I'm trying something new. I'm writing this entire post from my phone. This may possibly be a mistake as in the past week my stupid piece of pocket plastic has twice crapped out on me, causing me to twice lose all my photos, apps, info, pretty much all the stuff I had taken for granted. *stupid smart phone*
Also writing from here is much MUCH more time consuming. I type with a relatively high degree of accuracy at around 70 wpm. In all honesty, I have no idea if this is fast or slow when compared to other people. I really don't care. What I do know is it's a helluva lot faster than I swype on my little digital keyboard.
Also I'm shit with editing. Typically, I'll type out whatever bullshit I feel like writing and hit publish without a second look. I know this is a cardinal sin in the writing world, and often I'll go back after publishing, re-read whatever I put out there, and discover all sorts of small errors. Whatever. Maybe someday I'll learn to care. Maybe using my phone will force me to. Autocorrect has introduced me to a whole new world of headaches. *stupid smart phone*
So why am I doing this? Simple. I need my fix. I don't even need, or necessarily have anything to say. I just need to see my own words in front of me. I need that hope that other people might see them as well. I'm a strange sort of junkie who has gone too long without the next hit, and like that junkie who has exhausted all other resources, I've gone to my last available dealer. The product may be shit. I may have to work twice as hard to get where I'm going, but goddammit I gotta do something.

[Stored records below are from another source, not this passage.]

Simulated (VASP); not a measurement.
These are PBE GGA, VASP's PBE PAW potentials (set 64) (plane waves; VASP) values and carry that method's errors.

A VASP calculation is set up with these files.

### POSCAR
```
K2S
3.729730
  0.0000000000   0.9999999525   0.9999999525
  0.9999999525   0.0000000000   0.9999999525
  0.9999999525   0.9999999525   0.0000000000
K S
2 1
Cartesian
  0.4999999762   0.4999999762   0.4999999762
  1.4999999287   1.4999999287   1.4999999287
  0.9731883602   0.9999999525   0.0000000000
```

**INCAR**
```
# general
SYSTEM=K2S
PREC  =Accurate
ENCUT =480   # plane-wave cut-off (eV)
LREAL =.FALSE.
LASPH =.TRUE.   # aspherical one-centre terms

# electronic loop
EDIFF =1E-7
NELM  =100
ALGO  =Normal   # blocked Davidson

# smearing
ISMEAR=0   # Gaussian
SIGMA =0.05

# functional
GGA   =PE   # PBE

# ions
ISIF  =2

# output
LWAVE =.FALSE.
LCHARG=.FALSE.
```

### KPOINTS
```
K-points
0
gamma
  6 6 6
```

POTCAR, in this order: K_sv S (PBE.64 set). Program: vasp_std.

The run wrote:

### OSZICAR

I have two real computers. Or rather I have two overpriced, overused paper weights. My desktop died a couple years ago. I still have it around, but it's just so much an elaborate dust collector. My life, being nothing if not defined by bad timing, has thrown me the challenge of losing my laptop right in the midst of my move. Now it sits there, starting at me. Mocking me with strange mechanical laughter every time I hit the power button. It goes into a strange boot loop, and won't even let me try safe mode.
I know both of my computers may be fixable, but this costs money, and moving is expensive, so it may be a bit until I get all those little irritants worked out. Or perhaps just save my pennies and get a new one. Either way, until that happens, I have my little un-trusty phone to get me through.
So on to other things.
Pretty much done. In the final stages of cleaning. Getting a few remaining possessions out of the old place and into the new. I like the new place, new roommates. It's comfortable. Inviting. Warm. It's not yet home. I'm okay with that. I've mentioned previously that I'm a homeless soul, so wherever I put my head at night is usually fine. I've a feeling I'll really enjoy it there, once I acclimate to all the little necessary adjustments. There will probably be a lot less walking around naked, but who knows, maybe the new roomies will have to make adjustments too.
I hate this time of year. Everything real feels like it's put on hold until after the new year when people return to normal. I always feel like that month between Thanksgiving and Christmas is spent in this weird phase of making plans. I actually have no problem with the actual day, and usually quite enjoy it. Throw my birthday on top of it all, and I do have so many good times, but really...all the fucking plans. The priorities, that any other time of year, just wouldn't be. It becomes very difficult to "just be" during this time of year.
Still acting. Have another audition in a week. Need to find a monologue. Prepare. Memorize. Make sure my clothes that don't have holes are clean. Do my best, hope for the best.
Still dedicated to my bachelorhood. I really don't anticipate any change there. It would be nice to find similarly minded folks of the opposite sex, but I don't really anticipate any change there either. Still eating crap, consuming too much caffeine and nicotine, not sleeping much, and overbooking my schedule...fast tracking myself to an earlier grave. Don't really anticipate much change there. So really nothing has changed.
I do have other, more interesting things on my mind, but for now, I just want to see if doing all of this is even doable with a *stupid smartphone*.